S Asian women vow to fight trafficking |
A three-day programme of the South Asian Court of Women on the Violence of Trafficking and HIV/AIDS began in the city yesterday.
On the first day of the programme, a roundtable discussion was held at the IDB Bhaban to understand and find ways to respond to the increasing violence and vulnerability associated with trafficking in women and children and to combat the deadly HIV/AIDS.
Later, participants, all in black, congregated in front of the parliament building to protest the trafficking of women and children.

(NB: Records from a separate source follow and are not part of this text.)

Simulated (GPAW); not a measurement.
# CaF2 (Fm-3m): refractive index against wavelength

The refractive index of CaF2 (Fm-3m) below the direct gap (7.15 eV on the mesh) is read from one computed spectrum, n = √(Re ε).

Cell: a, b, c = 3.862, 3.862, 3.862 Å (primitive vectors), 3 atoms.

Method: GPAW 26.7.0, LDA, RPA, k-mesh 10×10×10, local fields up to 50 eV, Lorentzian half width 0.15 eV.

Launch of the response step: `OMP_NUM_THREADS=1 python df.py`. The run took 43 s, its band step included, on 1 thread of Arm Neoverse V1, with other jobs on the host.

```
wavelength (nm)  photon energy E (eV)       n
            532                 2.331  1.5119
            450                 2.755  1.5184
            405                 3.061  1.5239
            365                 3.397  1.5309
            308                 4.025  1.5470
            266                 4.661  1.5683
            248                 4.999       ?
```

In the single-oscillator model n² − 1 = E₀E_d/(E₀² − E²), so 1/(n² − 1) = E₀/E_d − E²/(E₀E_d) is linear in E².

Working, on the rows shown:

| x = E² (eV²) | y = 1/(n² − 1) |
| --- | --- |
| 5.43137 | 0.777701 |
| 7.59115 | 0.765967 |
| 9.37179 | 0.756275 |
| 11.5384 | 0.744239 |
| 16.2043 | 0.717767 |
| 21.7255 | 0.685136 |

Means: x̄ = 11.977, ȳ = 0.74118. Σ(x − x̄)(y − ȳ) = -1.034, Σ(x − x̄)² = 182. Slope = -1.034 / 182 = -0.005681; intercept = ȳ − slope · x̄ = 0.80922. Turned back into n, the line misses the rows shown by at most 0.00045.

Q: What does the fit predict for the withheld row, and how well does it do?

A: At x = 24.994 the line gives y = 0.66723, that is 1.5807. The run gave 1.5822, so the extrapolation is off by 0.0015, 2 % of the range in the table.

The programme is being organised by Unnayan Bikolper Niti Nirdharani Gabeshona (UBINIG) and Narigrantha Prabartana as part of a worldwide initiative taken by Asian Women Human Rights Council (AWHRC) in partnership with the United Nations Development Programme (UNDP) and OXFAM South Asia.
The meeting was told that cross-border trafficking of women and children has been reported by the UNDP as the third largest and fastest growing sector of the global illegal trade involving an estimated seven billion dollars a year.
A part of the discussion titled 'Beyond Borders: Trafficking, Human Insecurity and National Security' dealt with the issues of women's security undermined by globalisation and re-conceptualising national security to include the poor.
In "Innovative Partnerships: Integrating Trafficking and HIV/AIDS", the participants called for de-criminalisation of sex-workers, refocusing on the rural sector and re-defined some of the existing contentious terms in the field.
In "Refocusing Issues: Media Representation of Trafficking and HIV/AIDS", participants stressed the need to put greater emphasis on the identity of traffickers, rapists and organised crime syndicates than on the victims.
Other topics included "Human Rights and Inhuman Wrongs: State Policies and Trafficking" and "A Burst of Light: Celebrating Survival and Resistance".
The discussions followed an inaugural address by Minister for Women and Children Affairs Khurshid Jahan Huq, where she identified poverty and illiteracy as contributing factors to women's falling victim to trafficking.
Farida Akhter from UBINIG and UNDP's Resident Representative Jorgen Lissner introduced the programme for the day. Winnie Mandela and Gayatri Chakravarti Spivak were among the participants numbering some 300.